No comments (yet). Help our readers and give a thumbs up to any comment you found helpful!

    1. Your soup was good i didn’t put alot of rosemary in it and added a little extra garlic and other seasoning. My mother-in-law liked it and I did to but I worked 8 hours and she added more into when I was at work. She added potatoes which I was she wouldn’t have.5 stars

  1. It might be 90 degrees outside (and rising) but my office kitchen is always freezing and this is the perfect lunch to warm me up. This is such a yummy comfort food dish! Also the onion trick is life-changing.5 stars

  2. You can try filling the plastic solo cups mid-way and freezing (like we used to freeze juice in cups as a kids) then store in a large zip lock bag. So when you’re ready to heat and eat just pop out a cube or two heat it up and add your noodles.

  3. I am going to make this for dinner tonight. However, I have a whole chicken in mind. Did you ever make this with a whole chicken as you mentioned? I am also going to add homemade frozen-type noodles at the end–while shredding the chicken. I have rosemary and thyme in my garden and am always happy to find recipes that call for them. I think it will be yummy!
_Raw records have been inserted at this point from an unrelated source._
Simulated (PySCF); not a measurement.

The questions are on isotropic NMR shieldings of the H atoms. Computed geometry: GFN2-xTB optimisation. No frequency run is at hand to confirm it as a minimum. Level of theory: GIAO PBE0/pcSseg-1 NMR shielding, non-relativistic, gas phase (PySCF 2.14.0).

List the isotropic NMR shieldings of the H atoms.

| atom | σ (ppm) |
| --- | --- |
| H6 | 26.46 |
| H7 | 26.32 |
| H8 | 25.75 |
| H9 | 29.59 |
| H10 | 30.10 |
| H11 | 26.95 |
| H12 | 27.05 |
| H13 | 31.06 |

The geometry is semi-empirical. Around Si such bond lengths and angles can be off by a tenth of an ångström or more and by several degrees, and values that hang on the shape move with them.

    1. Hi Marita! I’m sorry I was unable to answer your comment yesterday. I have not tried this recipe with a whole chicken yet, but I think it would be delicious. I hope you enjoyed the recipe!

  4. I made this exactly as the recipe called for. I cooked the soup on high for 3 hours. Added the noodles into the slow cooker for 10 minutes after the 3 hours. The carrots were still entirely too hard, crunchy. As well as the celery. I feel like this could have used an additional hour at high… even the chicken wasn’t soft and didn’t shred easily. I also feel like I had entirely too much chicken for the amount of noodles. That being said, this beats a can of chicken noodle soup any day. Next time, I will either cook on low for 6 hours or extend the high cooking time to 4 hours. I’ll also add more noodles. I also will double the bay leaf and rosemary just because I like those flavors and didn’t feel like they really popped. Thank you for the recipe!!!4 stars

  5. Making the soup at 3x recipe. Calls for 21-24 cups of the stock.  Down further it says pour 6 cups over all the 
    Ingredients and cook. Then it says add as much of the one cup left if the stock. So , in total that’s 7 cups. 
    Why does it call for the 21-24 cups ? Am I missing something?  
    Thanks!

    1. Hi Margaret! When you click the 3x button, it only updates the recipe ingredients, so the instructions will still need to be adjusted accordingly. I hope this helps!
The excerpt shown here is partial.